The board of directors are responsible for the total and effective control of the Group. The board is composed of thirteen non-executive directors and four executive directors.
The chairman of the board is an independent non-executive director in accordance with the requirements of the King Code.
The non-executive directors are selected for specific terms and their reappointment is not automatic, but by way of vote. The executive directors and the company secretary are appointed by the board.
The board also has three committees, namely, the audit and risk committee, the nominations committee and the human capital committee wherein it addresses certain specialised issues. Each committee has a charter and mandate and each committee chairman reports on the respective committees deliverables at the subsequent board meeting.
In this financial year, the board met six times and reviewed, inter alia, strategy, operating and capital budgets and marketing plans. Other matters relating to the overall Group objectives were also discussed.
The board fulfils its duties in terms of a decision-making framework which is reviewed from time to time.

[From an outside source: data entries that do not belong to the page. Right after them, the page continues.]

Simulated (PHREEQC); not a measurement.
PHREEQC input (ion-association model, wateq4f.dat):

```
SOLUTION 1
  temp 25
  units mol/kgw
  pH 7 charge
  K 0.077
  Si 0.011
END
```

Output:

Further, a board effectiveness assessment is undertaken annually and this process is driven by the nomination committee. This year the board followed a hybrid methodology whereby fifty percent of the board participated by way of a written questionnaire and fifty percent by way of a face-to-face meeting with an independent assessor. The results of the said board effectiveness process were analysed by the nomination committee and areas of concern as well as merit were tabled at a board meeting for discussion and strategy.